Movie review: SRK's Chennai Express is Rohit Shetty's tribute to DDLJ
Padukone is actually quite good and far more consistent than Khan as an actor in Chennai Express. The pair have great chemistry and there are a few old-school Bollywood moments that work.
By Suprateek Chatterjee
At some point during the third act of Chennai Express, the latest sure-to-be-a-moneyspinner from director Rohit 'Midas touch' Shetty, it becomes painfully apparent that part of the film is a tribute to Dilwale Dulhaniya Le Jayenge, as re-imagined by Shetty. As you sit through the climax, which features Shah Rukh Khan getting beaten to a pulp by Parmeet Set—oops, I mean Nikitin Dheer (who plays love-interest rival Tangaballi), you're already drawing parallels to DDLJ's iconic final scene. Props for nostalgia value.

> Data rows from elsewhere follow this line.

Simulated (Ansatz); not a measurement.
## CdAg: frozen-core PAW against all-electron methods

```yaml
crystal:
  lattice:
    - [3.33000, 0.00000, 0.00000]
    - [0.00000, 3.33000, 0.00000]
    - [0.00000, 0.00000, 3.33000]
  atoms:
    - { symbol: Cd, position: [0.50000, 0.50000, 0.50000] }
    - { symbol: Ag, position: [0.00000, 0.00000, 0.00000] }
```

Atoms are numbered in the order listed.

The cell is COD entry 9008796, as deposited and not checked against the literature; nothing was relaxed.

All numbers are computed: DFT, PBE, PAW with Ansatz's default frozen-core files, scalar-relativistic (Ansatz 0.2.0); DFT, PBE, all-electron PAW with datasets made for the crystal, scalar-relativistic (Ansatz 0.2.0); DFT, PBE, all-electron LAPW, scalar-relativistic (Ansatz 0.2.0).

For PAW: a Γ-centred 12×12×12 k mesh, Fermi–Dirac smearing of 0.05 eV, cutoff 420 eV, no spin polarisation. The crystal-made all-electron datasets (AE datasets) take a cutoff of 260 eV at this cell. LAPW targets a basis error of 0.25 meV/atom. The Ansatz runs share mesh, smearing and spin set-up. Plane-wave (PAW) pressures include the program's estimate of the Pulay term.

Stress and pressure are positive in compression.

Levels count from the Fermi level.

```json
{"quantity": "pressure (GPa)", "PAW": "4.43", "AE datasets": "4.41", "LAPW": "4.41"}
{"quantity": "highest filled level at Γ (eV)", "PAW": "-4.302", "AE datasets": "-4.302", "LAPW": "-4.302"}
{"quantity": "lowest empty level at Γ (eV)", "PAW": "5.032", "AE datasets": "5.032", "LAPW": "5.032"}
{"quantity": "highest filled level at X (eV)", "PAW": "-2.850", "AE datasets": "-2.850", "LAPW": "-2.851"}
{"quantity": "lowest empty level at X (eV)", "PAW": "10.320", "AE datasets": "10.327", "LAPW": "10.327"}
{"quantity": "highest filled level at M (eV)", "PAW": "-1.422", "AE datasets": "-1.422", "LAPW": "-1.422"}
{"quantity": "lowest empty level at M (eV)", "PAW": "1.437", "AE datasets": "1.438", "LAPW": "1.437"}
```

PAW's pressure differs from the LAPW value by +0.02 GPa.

And then, the movie ends. The final words of Khan's narrative voice-over are: “Kyunki dilwale dulhaniya le jaayenge.” Groan. Captain Obvious called, he says hello.
This is Shetty's mission statement – to make sure that if there are two people in a theatre of 300 who didn't get the joke/reference/pun he's been hammering in, he's going to make damn sure those two don't go home confused. It's almost like he's paraphrasing a line from Paresh Rawal's character in Andaaz Apna Apna and telling the audience: “Director main hoon, joke idhar hai.”
Every director belonging to the mainstream Bollywood brat-pack does this, of course, but it drives me especially nuts when Shetty follows suit. Because the guy really knows his craft, from a commercial cinema point of view. He knows his set pieces. He knows how to use a sweeping helicopter shot to make a moment seem grand and then follow it with a jerky, handheld shot so that it still seems gritty (so what if he's taken a leaf out of Michael Bay's book). He knows how to add a touch of quirkiness to everything. He's good at being irreverent and taking pot-shots, especially at himself.
He just doesn't know when to stop.
Chennai Express starts off on an agreeable note, with Khan (you know he's called Rahul) narrating the back-story of his character: a 40-year-old man-child who handles his family's mithai business. Orphaned at a young age, he has been brought up mostly by a doting, cricket-loving grandfather (a delightful cameo by the venerable Lekh Tandon). When Dadaji suddenly passes away, Khan must go to Rameswaram in Tamil Nadu (this is important because Shetty proceeds to treat all of South India as a single geographical entity) to scatter his ashes.
Along the way, he meets Meenamma (Deepika Padukone), who is the South Indian everywoman – basically, an attractive, doe-eyed version of Bhavana Balsaver's character from Zabaan Sambhal Ke. She's the daughter of a don and running away from home to escape an arranged marriage.
To be fair, the first act is tolerable and at times even enjoyable, especially if you go in with rock-bottom expectations (as I did). It has a whimsical, John Hughes-like quality to it; reminiscent of early '90s Hollywood comedies like Home Alone and Mrs Doubtfire – cheesy, but tolerably so. Khan hams, but every now and then he ad-libs and deadpans successfully. I found myself laughing out loud more than a couple of times, albeit with palm planted firmly on face. Padukone is actually quite good and far more consistent than Khan as an actor in Chennai Express. The pair have great chemistry and there are a few old-school Bollywood moments that work.
But trust good ol' Bollywood excess and relentless North-Indian-centric stereotyping to ruin the party – although, if it's any consolation, it could have been much worse. Since the material is slight and familiar, the story essentially ends up limping from gag to gag. Predictably enough, Chennai Express starts going off the rails around the one-hour mark and, towards the end, sputters and dies like Archie Andrews's jalopy.
Shetty, of course, takes care to pull entire sequences out of his tried-and-tested bag of tricks (it's a telling sign when the audience applauds at the first sign of a car turning turtle in slow motion) and saves the day every now and then. But all the shock and awe in the world can't hide the fact that he is running out of ideas.
Suprateek Chatterjee is editor of Visual Disobedience, a community for emerging indie artists, and a freelance writer. In his spare time, he likes to compose music with his electro-rock band Vega Massive and his Twitter handle is @SupraMario.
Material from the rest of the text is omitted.